Students Volunteer for Great Canadian Shoreline Cleanup

Event held at Serpentine Greenway June 8 by Sustainable KSA

Alyssa Laube / The Runner

On a rainy Wednesday afternoon, ten volunteers gather at the Serpentine Greenway for Sustainable KSA’s Great Canadian Shoreline Cleanup. The Kwantlen Student Association’s Sustainability Coordinator, Mairi Lester, hands out gloves, pincers, and garbage bags shortly before the group splits in half to tidy opposite sides of the five kilometre-long greenway, which qualifies as shoreline material for the creek and ponds it harbours.

Sustainable KSA has been organizing the event for the past three years, producing a total of five cleanups and “close to fifty or sixty kilos of waste.” The one held at the Serpentine Greenway on  June 8 is their sixth to-date, with the seventh planned for this coming September.

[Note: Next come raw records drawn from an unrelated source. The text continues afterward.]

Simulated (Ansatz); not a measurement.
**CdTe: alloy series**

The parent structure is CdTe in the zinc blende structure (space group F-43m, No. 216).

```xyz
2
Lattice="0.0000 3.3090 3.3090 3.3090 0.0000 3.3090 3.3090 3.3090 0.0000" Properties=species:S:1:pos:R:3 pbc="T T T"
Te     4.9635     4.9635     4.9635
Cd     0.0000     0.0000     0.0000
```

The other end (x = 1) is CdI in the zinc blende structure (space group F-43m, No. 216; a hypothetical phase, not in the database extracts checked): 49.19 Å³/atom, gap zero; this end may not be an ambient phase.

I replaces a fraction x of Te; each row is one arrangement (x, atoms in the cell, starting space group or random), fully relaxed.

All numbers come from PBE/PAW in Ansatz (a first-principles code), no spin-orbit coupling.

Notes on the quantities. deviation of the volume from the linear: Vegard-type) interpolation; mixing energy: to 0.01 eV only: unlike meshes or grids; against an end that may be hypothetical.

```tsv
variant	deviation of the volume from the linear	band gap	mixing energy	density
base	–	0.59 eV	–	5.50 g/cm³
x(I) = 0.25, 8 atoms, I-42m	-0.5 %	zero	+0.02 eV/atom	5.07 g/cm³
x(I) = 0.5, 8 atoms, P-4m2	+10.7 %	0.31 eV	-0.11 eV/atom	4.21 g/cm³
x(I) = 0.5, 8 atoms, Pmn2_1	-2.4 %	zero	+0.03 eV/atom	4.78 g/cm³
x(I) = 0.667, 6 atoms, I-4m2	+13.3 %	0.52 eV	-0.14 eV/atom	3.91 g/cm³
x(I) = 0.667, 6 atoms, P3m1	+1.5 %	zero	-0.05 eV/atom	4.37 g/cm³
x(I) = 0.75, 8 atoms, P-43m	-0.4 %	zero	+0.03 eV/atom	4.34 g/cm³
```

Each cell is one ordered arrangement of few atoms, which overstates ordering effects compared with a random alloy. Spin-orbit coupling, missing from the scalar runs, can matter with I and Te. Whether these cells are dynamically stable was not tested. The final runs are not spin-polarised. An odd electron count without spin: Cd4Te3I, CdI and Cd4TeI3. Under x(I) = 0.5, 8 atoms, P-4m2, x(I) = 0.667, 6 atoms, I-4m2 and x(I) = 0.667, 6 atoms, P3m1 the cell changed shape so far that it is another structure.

The Serpentine Greenway, although small, is home to a local ecosystem that could be disturbed by the litter strewn across its premises. As an area that is regularly frequented by students, families, and other members of the community, Lester considers it the ideal area for the cleanup.

“It was the nearest place to Surrey campus, and I knew it was within walking distance and it didn’t have a coordinator, so it made perfect sense to us,” she says.

She also chooses to continue hosting the cleanups twice per year because it “doesn’t take a lot of preparation and doesn’t cost money to run.” It also gives the KSA an opportunity to “do something that helps improve our community and the environment,” and brings Kwantlen Polytechnic University students from various faculties together. Although she notes that they “shouldn’t do it just to get thanks,” Lester has also been commended by passing members of the community while neatening up the spaces.

“It’s important that we give back to our community and I think this is a visible way to see some students out doing something, not for the sake of getting their degree or getting a project done, but just to give back,” she says.

The KSA’s vice president of student life Natasha Lopes seconds that statement, saying that the cleanups are “acknowledging the area we live in and making it better.” She personally used the greenway as a location for runs when she lived in the city, and calls it “a very widely used space.”

“I’m very thankful that we’re doing this cleanup, especially because I used to be one of the people who used that area, and there are still people who use that area and go for walks as families. It’s bringing the community together,” says Lopes.

Some of the more unusual items found over the past three years include mattresses, televisions, old bike parts, and baby carriages, but most of the litter collected consists of cigarette butts, wrappers, and miscellaneous plastic. After the volunteers are finished with the cleanup, they drop the bags off for the city of Surrey to collect and send a record of what they found to the Shoreline Cleanup Agency.

Sustainable KSA also looks after the campus garden and provides students with “education on how to use the organics system.” As well, they have a composter for the Grassroots, which they are hoping to get more use out of. Lester predicts that the fall will be spent working with MultiPass, a program designed to “help people to use the bus or bike or walk or carpool,” and continuing management of the campus garden.